Once you close, you’ll need to know how to choose the right strategy for the park, how to hire the right kind of onsite staff, how to determine what capital improvements should be targeted, and how to find contractors who are skilled at working with mobile homes.

And, of course you’ll need to become proficient at the business requirements related to mobile home sales, licensing, bookkeeping, accounting, tax, etc.

After several years of making smart decisions to improve the park, the financial performance, and the resident experience, you’ll have a stabilized park that is performing in an efficient manner and producing consistent cash flow.

Partnering with an Expert

Given that most people do not have the access, the experience, the time, or the capital to buy large parks and turn them around, buying a park yourself is usually not the best option.

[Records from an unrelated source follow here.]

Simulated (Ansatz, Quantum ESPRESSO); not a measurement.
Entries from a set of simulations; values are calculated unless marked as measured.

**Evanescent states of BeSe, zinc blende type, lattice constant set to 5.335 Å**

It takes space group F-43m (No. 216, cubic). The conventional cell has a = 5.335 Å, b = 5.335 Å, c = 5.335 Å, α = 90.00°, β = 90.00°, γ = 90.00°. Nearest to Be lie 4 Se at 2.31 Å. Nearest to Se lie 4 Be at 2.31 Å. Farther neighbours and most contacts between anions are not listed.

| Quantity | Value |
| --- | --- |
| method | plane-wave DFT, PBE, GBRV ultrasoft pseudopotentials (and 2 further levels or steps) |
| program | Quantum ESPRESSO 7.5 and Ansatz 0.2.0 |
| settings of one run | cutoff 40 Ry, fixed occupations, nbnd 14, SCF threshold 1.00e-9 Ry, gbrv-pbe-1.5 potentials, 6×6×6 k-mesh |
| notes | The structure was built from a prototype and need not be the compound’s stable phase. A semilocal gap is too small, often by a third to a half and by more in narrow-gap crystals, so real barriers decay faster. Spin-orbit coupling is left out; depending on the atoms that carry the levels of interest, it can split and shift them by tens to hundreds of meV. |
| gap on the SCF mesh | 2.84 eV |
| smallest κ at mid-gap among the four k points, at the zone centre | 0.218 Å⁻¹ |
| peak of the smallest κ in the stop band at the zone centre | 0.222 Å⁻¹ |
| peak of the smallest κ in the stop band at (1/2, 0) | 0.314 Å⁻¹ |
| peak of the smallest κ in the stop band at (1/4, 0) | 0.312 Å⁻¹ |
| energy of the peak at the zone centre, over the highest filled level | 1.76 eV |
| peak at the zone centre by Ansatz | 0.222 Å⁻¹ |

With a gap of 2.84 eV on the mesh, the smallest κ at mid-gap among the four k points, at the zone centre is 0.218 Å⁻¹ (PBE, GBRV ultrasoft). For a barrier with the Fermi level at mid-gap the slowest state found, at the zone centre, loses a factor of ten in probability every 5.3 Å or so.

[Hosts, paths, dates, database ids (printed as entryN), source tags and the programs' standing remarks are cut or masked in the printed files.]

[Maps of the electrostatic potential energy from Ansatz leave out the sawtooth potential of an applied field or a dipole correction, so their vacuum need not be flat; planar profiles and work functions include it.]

A much simpler way to invest in a mobile home park is to partner with an experienced park operator who is already good at all of the above.  This offers a passive investment experience with all the benefits of mobile home park ownership, but without any of the hassles.

The most common investment vehicles used for this kind of relationship are called “real estate syndications” and “real estate funds.”

What is a Real Estate Syndication?

A real estate syndication allows a group of investors to place their capital with an experienced park syndicator, with the goal of investing in a specific park.  The syndicator (commonly referred to as the “sponsor”) is responsible for all the tasks outlined above and the overall performance of the property, while the investors’ only responsibility is the contribution of capital.

What is a Real Estate Fund?

A real estate fund is similar to a syndication, but the goal of a fund is to invest in a “group of parks” instead of a single park.  The main advantage of investing in a fund is diversification, simply because the yield is derived from the blend of performance across all the parks in the fund.


Syndications and funds are a simple way to invest in real estate because the ownership is broken into shares.  Similar to the way you can purchase shares of public equities, you can purchase a portion of ownership in a much larger park or group of parks than you would have otherwise been able to.

Cash flow from the parks is split between the investors and the sponsor at regular intervals along the way.  Profits from the sale of the parks are also split between the investors and the sponsor, typically at the end of the investment.  In both cases, the distributions are calculated “per share” and paid out to investors in accordance with the number of shares they own.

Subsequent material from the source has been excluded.